Cauchy-Binet Formula/Example/m equals 1

From ProofWiki
Jump to navigation Jump to search

Theorem

Let $\mathbf A = \sqbrk a_{1 n}$ be a row matrix with $n$ columns.

and $\mathbf B = \sqbrk b_{n 1}$ be a column matrix with $n$ rows.

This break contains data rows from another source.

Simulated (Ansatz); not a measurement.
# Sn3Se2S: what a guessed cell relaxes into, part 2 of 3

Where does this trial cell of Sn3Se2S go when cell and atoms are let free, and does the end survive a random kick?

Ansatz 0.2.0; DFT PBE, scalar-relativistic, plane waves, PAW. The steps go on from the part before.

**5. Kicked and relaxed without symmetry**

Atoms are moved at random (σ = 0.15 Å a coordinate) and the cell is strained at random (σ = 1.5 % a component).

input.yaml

Let $\mathbf A \mathbf B$ be the (conventional) matrix product of $\mathbf A$ and $\mathbf B$.


Then:

$\ds \map \det {\mathbf A \mathbf B} = \sum_{j \mathop = 1}^n a_j b_j$

where:

$a_j$ is element $a_{1 j}$ of $\mathbf A$
$b_j$ is element $b_{j 1}$ of $\mathbf B$.


Proof

The Cauchy-Binet Formula gives:

$\ds \map \det {\mathbf A \mathbf B} = \sum_{1 \mathop \le j_1 \mathop < j_2 \mathop < \cdots \mathop < j_m \mathop \le n} \map \det {\mathbf A_{j_1 j_2 \ldots j_m} } \map \det {\mathbf B_{j_1 j_2 \ldots j_m} }$

where:

$\mathbf A$ is an $m \times n$ matrix
$\mathbf B$ is an $n \times m$ matrix.
For $1 \le j_1, j_2, \ldots, j_m \le n$:
$\mathbf A_{j_1 j_2 \ldots j_m}$ denotes the $m \times m$ matrix consisting of columns $j_1, j_2, \ldots, j_m$ of $\mathbf A$.
$\mathbf B_{j_1 j_2 \ldots j_m}$ denotes the $m \times m$ matrix consisting of rows $j_1, j_2, \ldots, j_m$ of $\mathbf B$.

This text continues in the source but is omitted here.